I'll consider that the centos6 VM has IP 192.168.1.2/24 on (unique) interface eth0, and default gw 192.168.1.1. Let's add a new routing table and rule for the alternate gateway 192.168.1.10:

# ip route add table 10 default via 192.168.1.10
# ip rule add fwmark 10 lookup 10

Put the iptables rules (here only the mangle table is needed):

# iptables-restore << 'EOF'
*mangle
:PREROUTING ACCEPT [0:0]
:INPUT ACCEPT [0:0]
:FORWARD ACCEPT [0:0]
:OUTPUT ACCEPT [0:0]
:POSTROUTING ACCEPT [0:0]
-A PREROUTING -j CONNMARK --restore-mark
-A PREROUTING -m mark ! --mark 0 -j RETURN
-A PREROUTING -i eth0 -p tcp -m tcp --dport 80 -j MARK --set-mark 10
-A PREROUTING -i eth0 -p tcp -m tcp --dport 443 -j MARK --set-mark 10
-A PREROUTING -m mark ! --mark 0 -j CONNMARK --save-mark
-A OUTPUT -m connmark ! --mark 0 -j CONNMARK --restore-mark
COMMIT
EOF

Now any flow received on ports 80 or 443 will mark the incoming packets and their replies. This mark will be used by the routing stack to change the gateway to 192.168.1.10 for incoming and replies (mangle/OUTPUT triggers a reroute check, see 2nd link below).

It appears there's no need to use src_valid_mark in this case, but just set it or set rp_filter=2 if it doesn't work. This setting won't allow also receiving dnated traffic through 192.168.1.1.


Some links:

  • To Linux and beyond ! Netfilter Connmark
  • Packet flow in Netfilter and General Networking

Solution 2:

Judging from comments the most immediate and important omission is turned off ip forwarding. Just:

echo 1 > /proc/sys/net/ipv4/ip_forward

and check if now the DNATted packets arrive to IP6.

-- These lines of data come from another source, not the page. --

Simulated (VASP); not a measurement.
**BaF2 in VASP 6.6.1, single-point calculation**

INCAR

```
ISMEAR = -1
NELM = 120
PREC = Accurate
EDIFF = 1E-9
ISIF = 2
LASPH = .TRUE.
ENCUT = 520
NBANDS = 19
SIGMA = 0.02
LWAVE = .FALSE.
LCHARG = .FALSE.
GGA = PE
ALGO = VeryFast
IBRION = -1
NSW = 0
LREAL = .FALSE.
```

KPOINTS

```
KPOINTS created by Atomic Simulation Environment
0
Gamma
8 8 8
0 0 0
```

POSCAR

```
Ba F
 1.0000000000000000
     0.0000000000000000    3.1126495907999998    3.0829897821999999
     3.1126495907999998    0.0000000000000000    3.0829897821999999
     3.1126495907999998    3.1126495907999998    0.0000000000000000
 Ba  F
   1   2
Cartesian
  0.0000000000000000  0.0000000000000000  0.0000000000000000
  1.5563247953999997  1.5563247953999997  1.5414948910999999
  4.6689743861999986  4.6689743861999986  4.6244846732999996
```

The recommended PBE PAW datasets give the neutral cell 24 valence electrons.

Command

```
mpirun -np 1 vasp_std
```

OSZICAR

The second issue is asymmetric routing. The DNATted packets come to IP6 through 192.168.1.10 (IP5) where they are modified (destination address is altered). The return packets will go through default gateway on the LAN (182.168.1.1) and they will not be modified on route to the connection origin. They will likely keep their RFC1918 address or will be SNATted to something different on 192.168.1.1 and will never match any connection on their destination and will likely be dropped.

EDIT:

So, to address FORWARD chain I would rewrite it to the following (much simpler IMHO):

table inet filter {
:
    chain FORWARD {
            type filter hook forward priority 0; policy drop;
            ct state established,related accept
            ct status dnat accept
    }
:
}